Spring may not be in the air just yet, but that doesn’t mean we aren’t meticulous about planning our wardrobes. With the popularity of Netflix’s show Bridgerton, regal silhouettes are all the rave. Keeping us on-trend for the upcoming season, Mood Fabrics’ Jarrah Dress boasts of Regency-core in all of its opulence. The empire waist is formed by the most delicate gathers. Your eyes are quickly drawn to the deep plunging neckline, complimented with a perfect bow in the center. Beaded trim along the neck and waist adds just the right amount of elegance to this sexy little number! All you need now are the perfect lace gloves and accessories to complete your look. Download this free pattern now and add the Jarrah Dress to your Spring sewing line-up!

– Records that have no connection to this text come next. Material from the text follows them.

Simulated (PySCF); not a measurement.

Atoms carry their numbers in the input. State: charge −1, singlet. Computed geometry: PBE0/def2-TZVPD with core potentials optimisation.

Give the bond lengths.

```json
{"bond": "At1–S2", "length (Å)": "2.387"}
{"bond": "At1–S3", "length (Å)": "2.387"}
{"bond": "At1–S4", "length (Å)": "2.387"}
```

Purchase Materials Used Below:
- 3 yards of Premium Suzie Creole Pink Poly Crepe
- 2 yards of Granada Dark Sand Twill Acetate Lining
- 3 yards of Vintage Fancy Pearl Beaded Fringe Trim
- MDF236 – The Jarrah Dress Sewing Pattern (free download below!)
Alternative Recommended Fabrics:
All seam allowances are 1/2″ unless otherwise stated. See chart below for sizing specifications. Note, this specific pattern is available up to a size 30.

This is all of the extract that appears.